Entertainment

HELMET HATH NO FURY

IS there a single true-life underdog of the sport ing pursuits who has yet to have a movie made about him or her? “The Longshots” (awful title, guys) plays every instrument in the cliché orchestra, but it at least plays them well, and its characters are likable enough to settle in with for a pleasant hour and a half.

Curtis (Ice Cube) is an unemployed dirtbag who spends his days sipping tallboys while watching the kids play football. It’s a tallboy kind of town in Illinois, where leading industries include working in a diner and selling scratch-off lottery tickets. Asked by his sister-in-law to watch over his niece after school and give her a little encouragement when she’s down, Curtis chafes. “I ain’t got no encouragement,” he says. “None. Get Dr. Phil or the Dog Whisperer.”

The girl, Jasmine (Keke Palmer of “Akeelah and the Bee”), isn’t thrilled to be his new mentee. “You really stink,” Jasmine tells him, and she isn’t being figurative.

Curtis carries a football with him at all times, in memory of his former self – he was a high-school jock whose career ended ingloriously when he tore his ACL on the curb – so he teaches the girl how to throw.
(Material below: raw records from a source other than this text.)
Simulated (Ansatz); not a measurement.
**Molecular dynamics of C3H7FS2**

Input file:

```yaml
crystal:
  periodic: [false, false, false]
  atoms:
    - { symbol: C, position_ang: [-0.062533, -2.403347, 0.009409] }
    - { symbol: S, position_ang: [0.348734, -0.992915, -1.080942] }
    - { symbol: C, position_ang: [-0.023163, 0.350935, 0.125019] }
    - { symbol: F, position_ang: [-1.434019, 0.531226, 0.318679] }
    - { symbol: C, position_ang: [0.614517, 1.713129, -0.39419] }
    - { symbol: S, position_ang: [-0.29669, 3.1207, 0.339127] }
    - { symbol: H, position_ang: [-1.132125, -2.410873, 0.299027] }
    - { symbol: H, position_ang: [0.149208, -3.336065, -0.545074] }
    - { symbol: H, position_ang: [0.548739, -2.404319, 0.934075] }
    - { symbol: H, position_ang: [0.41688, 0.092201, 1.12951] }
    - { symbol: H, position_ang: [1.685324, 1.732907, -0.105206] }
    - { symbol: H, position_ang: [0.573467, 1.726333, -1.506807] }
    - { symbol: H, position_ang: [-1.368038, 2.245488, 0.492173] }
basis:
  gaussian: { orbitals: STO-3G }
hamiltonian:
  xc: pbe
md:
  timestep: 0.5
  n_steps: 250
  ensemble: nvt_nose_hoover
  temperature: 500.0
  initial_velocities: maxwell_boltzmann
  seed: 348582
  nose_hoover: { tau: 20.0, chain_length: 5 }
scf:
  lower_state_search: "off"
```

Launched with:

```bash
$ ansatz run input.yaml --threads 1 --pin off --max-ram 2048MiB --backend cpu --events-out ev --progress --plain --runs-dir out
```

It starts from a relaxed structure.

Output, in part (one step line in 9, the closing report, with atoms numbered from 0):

“Do you know what a down-and-out is?” he asks.

“You?” she replies.

Jasmine is going to end up being the star quarterback on a boys’ team – something like this actually happened in Illinois – which means the sports-movie machinery will clank pretty loudly (early stumbles, training montage, unexpected victories, the obligatory slo-mo scenes in the mud, a halftime pep talk in a key game, etc.).

Cube and Palmer, though, make it more than bearable. He is grouchy and worn-down but never begs for sympathy, and the movie does not rely too heavily on cheap physical gags. Palmer matches him by being slumped and shy.

Meanwhile, the brown and gray vision of slum life around them gives the movie a more convincing sense of place than can be found in the similarly uplifting sports movies cranked out by Disney every couple of months. The townsfolk are so plucky and happily integrated and cheerful in their poverty, though, that Frank Capra would have called this film corny.

Glancing at the credits, it’s startling to notice that the director is . . . Limp Bizkit singer Fred Durst. It’s as if he used his headbanging rock ‘n’ roll career as a way of getting noticed by the Hallmark Channel.

THE LONGSHOTS

Well-thumbed playbook.

Running time: 94 minutes. Rated PG (profanity). At the E- Walk, the 84th Street, the 19th Street, others.